No findings were identified.

1R22 Surveillance Testing

a. Inspection Scope

For the three surveillance tests identified below, the inspectors assessed whether the SSCs involved in these tests satisfied the requirements described in the TS surveillance requirements, the UFSAR, applicable licensee procedures, and whether the tests demonstrated that the SSCs were capable of performing their intended safety functions.

This was accomplished by witnessing testing and/or reviewing the test data. Documents reviewed are listed in the Attachment. The inspectors completed three samples, as defined in IP 71111.22.

Routine Surveillance Tests:

  • 0-SI-MIN-061-105.0, Ice Condenser - Ice Weighing, Revision 12 Containment Isolation Valve (CIV) Surveillance Tests:
  • 0-SI-SLT-043-258.2, Containment Isolation Valve LLRT Sampling System (FCV-43-22 &-23), Revision 16

b. Findings

No findings were identified.

RADIATION SAFETY

(RS)

Cornerstones: Occupational Radiation Safety and Public Radiation Safety

2RS1 Radiological Hazard Assessment and Exposure Controls

a. Inspection Scope

Hazard Assessment and Instructions to Workers: During facility tours, the inspectors directly observed radiological postings and container labeling for areas established within the radiologically controlled area (RCA) of the Auxiliary Building, Unit 1 (U1) lower containment, Independent Spent Fuel Storage Installation, and radioactive waste processing and storage locations. The inspectors independently measured radiation dose rates or directly observed conduct of licensee radiation surveys for selected RCA areas. The inspectors reviewed survey records for several plant areas including surveys for airborne radioactivity, gamma surveys with a range of dose rate gradients, surveys for alpha-emitters and other hard-to-detect radionuclides, and pre-job surveys for upcoming tasks. The inspectors also discussed changes to plant operations that could contribute to changing radiological conditions since the last inspection. The inspectors attended pre-job briefings and reviewed Radiation Work Permit (RWP) details to assess communication of radiological control requirements and current radiological conditions to workers.

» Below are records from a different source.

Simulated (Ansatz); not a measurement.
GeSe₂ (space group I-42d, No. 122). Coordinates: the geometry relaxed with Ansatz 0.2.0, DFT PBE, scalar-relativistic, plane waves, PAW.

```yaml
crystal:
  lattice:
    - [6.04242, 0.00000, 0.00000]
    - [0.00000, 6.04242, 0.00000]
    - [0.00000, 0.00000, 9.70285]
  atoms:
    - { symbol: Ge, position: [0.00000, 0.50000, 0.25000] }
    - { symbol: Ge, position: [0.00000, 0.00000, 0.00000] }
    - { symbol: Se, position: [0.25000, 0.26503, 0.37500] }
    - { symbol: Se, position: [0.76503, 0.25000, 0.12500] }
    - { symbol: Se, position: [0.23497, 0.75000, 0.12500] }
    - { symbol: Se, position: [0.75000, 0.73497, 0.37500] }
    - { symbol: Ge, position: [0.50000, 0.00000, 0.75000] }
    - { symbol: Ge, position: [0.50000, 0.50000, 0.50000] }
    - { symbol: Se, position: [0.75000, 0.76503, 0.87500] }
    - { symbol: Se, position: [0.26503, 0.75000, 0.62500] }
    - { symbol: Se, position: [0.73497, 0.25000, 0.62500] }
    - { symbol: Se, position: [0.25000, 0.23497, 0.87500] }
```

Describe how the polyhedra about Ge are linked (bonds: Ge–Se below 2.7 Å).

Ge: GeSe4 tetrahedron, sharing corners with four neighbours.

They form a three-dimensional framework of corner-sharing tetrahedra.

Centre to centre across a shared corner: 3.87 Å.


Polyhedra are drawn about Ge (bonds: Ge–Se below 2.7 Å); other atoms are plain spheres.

Control of Radioactive Material: The inspectors observed surveys of material and personnel being released from the RCA using small article monitor, personnel contamination monitor, and portal monitor instruments. The inspectors discussed equipment sensitivity, alarm setpoints, and release program guidance with licensee staff.

The inspectors also reviewed records of leak tests on selected sealed sources and discussed nationally tracked source transactions with licensee staff.

Hazard Control: The inspectors evaluated access controls and barrier effectiveness for selected High Radiation Area (HRA), Locked High Radiation Area (LHRA), and Very High Radiation Area (VHRA) locations and discussed changes to procedural guidance for LHRA and VHRA controls with Radiation Protection (RP) supervisors. The inspectors reviewed implementation of controls for the storage of irradiated material within the spent fuel pool. Established radiological controls, including airborne controls and electronic dosimeter (ED) alarm setpoints, were evaluated for selected Unit 1 Refueling Outage 21 (U1R21) tasks. In addition, the inspectors reviewed licensee controls for areas where dose rates could change significantly as a result of plant shutdown and refueling operations. The inspectors also reviewed the use of personnel dosimetry including extremity dosimetry and multibadging in high dose rate gradients.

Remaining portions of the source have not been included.